Ok, maybe I go more than a little overboard, but when you're surrounded by all the pretty colors of yarn and paint, and there's that little app called "Pinterest" with endless possibilities....I think to myself "I want to make it all!" No seriously, sometime I find things that I want to make that I really shouldn't because I have no use for it in the long run other than just to have something pretty.
You see I'm not sure when this turned into an addiction. I will say that I think it has to do with the fact I am a Libra. I've read that we tend to to either try to be the best at whatever we're doing or at least try everything once. And that my friends lead me to where I am now. When I was younger I would watch my mom crochet and I wanted to learn how to do it so bad, but I didn't learn how to do it until about four or five years ago. I started with about 6 colors. If you know me, you'll know it was every color of the rainbow. I saw a rainbow chevron ripple that I wanted to duplicate and thought I got this in the bag!......I in fact did not have it in the bag. So I stopped trying and set that to the side.
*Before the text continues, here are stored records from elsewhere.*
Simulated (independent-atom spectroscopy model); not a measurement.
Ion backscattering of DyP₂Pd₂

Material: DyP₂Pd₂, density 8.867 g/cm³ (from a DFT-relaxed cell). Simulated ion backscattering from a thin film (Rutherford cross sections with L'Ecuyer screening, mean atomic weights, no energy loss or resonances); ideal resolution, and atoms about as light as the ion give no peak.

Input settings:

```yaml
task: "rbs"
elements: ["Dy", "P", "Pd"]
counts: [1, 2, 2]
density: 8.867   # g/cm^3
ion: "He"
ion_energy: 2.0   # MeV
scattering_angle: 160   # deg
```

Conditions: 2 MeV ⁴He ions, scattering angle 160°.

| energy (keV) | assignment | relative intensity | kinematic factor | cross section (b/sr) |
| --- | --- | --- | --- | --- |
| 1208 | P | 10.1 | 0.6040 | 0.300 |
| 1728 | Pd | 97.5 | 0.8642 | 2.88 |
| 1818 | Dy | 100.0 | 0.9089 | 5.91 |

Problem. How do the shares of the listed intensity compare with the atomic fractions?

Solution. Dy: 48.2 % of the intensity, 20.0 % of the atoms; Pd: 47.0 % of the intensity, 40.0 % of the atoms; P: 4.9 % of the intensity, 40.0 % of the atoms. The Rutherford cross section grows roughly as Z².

The next thing I tried giving a shot was art. After all I did take art four years in a row in high school, so why not. So I got everything I thought I needed to be an "Artist". This however did not go so well. I could do doodles and what I like to call children's book illustrations. At the time I didn't realize that this would later come in handy once I had kids. Skip forward to about last year, I decided to pick up painting. I thought I'd kind of flop doing that since I thought I did so terrible with pencil drawings, but surprisingly I was pretty good at it. I still paint from time to time, I just have to find the right thing to do because I'm not all that good with size proportions.
I gave cooking a try too...I failed at that haha. Not really good at that but I am really good with cakes and cupcakes. when I found that out I went nuts and tried to buy up the entire Wilton line of products. Even the cookie stuff, which I learned I am not that good at, but that's alright. My kids like my cookies, so that's good enough for me. But anyways, when I realized everyone loved my cupcakes I thought, "Wow! maybe I can be like Buddy from Cake Boss!" I was again wrong. A horrible experience with a piping bag and I set down my baking apron and moved on.
I shortly went back to crocheting. I had no idea that I would practically wind up with my own mini store, but hey things happen. I'd see a cool pattern on Pinterest and go "oooh I want to make that, let me just buy this so I have it when I get around to making it." Doing this lead to me taking up almost half of my closet space. Something needed to be done. I didn't want to give it away obviously. trying to talk myself into giving it away was like watching Golum talk to himself. "my precious!!" So I just did what a logical person would do and went on a very strict no buy for a while, until I could get this massive yarn inventory smaller.....currently I have like 6 work in progresses.
For those wondering, I did get it under control....until I quit my "no buy" probation. and this is what happened about every weekend.... The first haul is from Christmas and it just kind of went from there.
I have figured out to better organize all my yarn. Its been a battle, But I regret nothing. I will eventually make all the things I have saved to my yarn stash board on Pinterest....all 1328 and counting. This picture at the bottom is currently my way of storing it all. However I don't want to show you what it looks like today haha. Just imagine four more of those big eco friendly bags, a crochet storage bin, and a few more of those cakes that are stacked on top. Yes I'll admit I have an addiction, but its a fun addiction where I can make cute things. I really want to make a bunch of stuff to sell at craft gallery, but I have a long way to go. So who knows, maybe by next year I'll have a booth up there. I'll let you guys know how that goes.